Everybody uses it as an emotional song for their emotional wedding slideshow, literally why???
If you look up the meaning, you'll see the song isn't really praising the Lord or whatever these people want, it's like they just heard "Hallelujah" and ignored everything else.
So now you have the bride and groom's smiling pictures scrolling by while the dude is rambling about "She tied you to a kitchen chair, She broke your throne and she cut your hair", WTF??? How come no one ever found this awkward???
Yeah I get it, Samson and Delilah, not really a good match for a wedding!
And it's overused to shit. Whatever deep meaning this song has, I cannot stand to hear it for the umpteenth time.
Especially not the music composing ramble of the opening verse.
Shut the fuck up about the the minor fall and the major lift.
Please use literally anything else for your photo montage I beg you.
Conversely, I absolutely LOVE that song.. However, I was introduced to it from the Leonard Cohen album it was originally released on. Everything after has been a crappy cover.
Cohen gives it the gravity it deserves, and you truly understand that it's not a religious song.
At least, not religious in the way the masses see it as. It's more the religion you find in a really great orgasm.

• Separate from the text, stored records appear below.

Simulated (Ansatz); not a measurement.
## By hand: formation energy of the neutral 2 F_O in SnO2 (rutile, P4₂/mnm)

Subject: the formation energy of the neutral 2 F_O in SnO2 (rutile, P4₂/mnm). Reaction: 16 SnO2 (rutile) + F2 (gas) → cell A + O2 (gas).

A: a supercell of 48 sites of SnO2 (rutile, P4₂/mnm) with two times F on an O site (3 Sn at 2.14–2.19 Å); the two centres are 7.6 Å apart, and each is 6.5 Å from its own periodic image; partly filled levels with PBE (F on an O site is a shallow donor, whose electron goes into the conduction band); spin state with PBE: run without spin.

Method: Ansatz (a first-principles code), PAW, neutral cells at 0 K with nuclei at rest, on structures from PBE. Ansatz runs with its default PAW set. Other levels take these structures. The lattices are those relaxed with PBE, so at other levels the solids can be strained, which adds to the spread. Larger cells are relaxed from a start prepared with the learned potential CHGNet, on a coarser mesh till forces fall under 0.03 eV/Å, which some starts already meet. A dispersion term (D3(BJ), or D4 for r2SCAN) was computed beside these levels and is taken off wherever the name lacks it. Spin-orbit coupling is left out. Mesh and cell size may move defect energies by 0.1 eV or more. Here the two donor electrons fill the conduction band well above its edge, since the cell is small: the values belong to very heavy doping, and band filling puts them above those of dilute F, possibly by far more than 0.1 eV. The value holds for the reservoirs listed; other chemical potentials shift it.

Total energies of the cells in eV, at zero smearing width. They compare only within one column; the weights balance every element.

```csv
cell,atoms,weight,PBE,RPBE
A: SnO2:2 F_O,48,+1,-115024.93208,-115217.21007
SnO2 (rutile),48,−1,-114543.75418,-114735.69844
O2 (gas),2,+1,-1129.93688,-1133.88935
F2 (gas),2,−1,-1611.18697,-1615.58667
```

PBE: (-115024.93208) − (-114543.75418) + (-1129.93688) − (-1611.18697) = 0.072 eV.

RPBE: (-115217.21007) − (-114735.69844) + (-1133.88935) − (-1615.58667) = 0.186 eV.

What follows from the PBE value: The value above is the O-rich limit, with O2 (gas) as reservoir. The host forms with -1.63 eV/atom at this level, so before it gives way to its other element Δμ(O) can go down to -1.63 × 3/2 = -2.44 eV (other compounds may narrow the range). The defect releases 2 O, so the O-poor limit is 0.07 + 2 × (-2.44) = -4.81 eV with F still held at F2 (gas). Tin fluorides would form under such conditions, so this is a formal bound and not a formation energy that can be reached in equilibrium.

There's a Leonard Cohen documentary where he talks about it taking decades to write, verses that were added and lost, more explicit verses.... Leonard Cohen was amazing.
Even Eliott Smith's version?
Not familiar with it, but probably.
I also heard this song as a Cohen song.
As a interesting aside, he performed at the Isle of Wight festival. Before he performed, there started a riot on the Isle of Wight. Well, the beginnings of a riot but the producers of the production decided they needed to get Cohen on stage. So, at 1-2am in the morning, they bang on Cohen's trailer saying, "Mr Cohen, we need you out here!" Blah blah blah...
They are doing this and the crowd is going bananas. Burning the stage, lighting shit on fire in the audience, you know, the general shit you might do in an inattentive security force (I can't speak to that). So, the crowd was kinda out of control.
So, Cohen comes out and he's got slippers on, his PJs, he's dressed for bed. And he gets on stage and looks out at everyone and he says, "Does everyone here have a match?"
And everyone is astounded at this statement because of course, everyone has a match?!?
Cohen says, "Can everyone who has a match, light it?"
Everyone lights their match.
"Take a look around, all those matches are people."
Then he started to play his first song, no idea which one. The crowd calmed down and took care of people the rest of the weekend. They didn't light the stage of fire again, they didn't burn any cars. It was a very peaceful concert, because of Leonard Cohen.
I love this story about Cohen so much because he could be a performer and a calmer.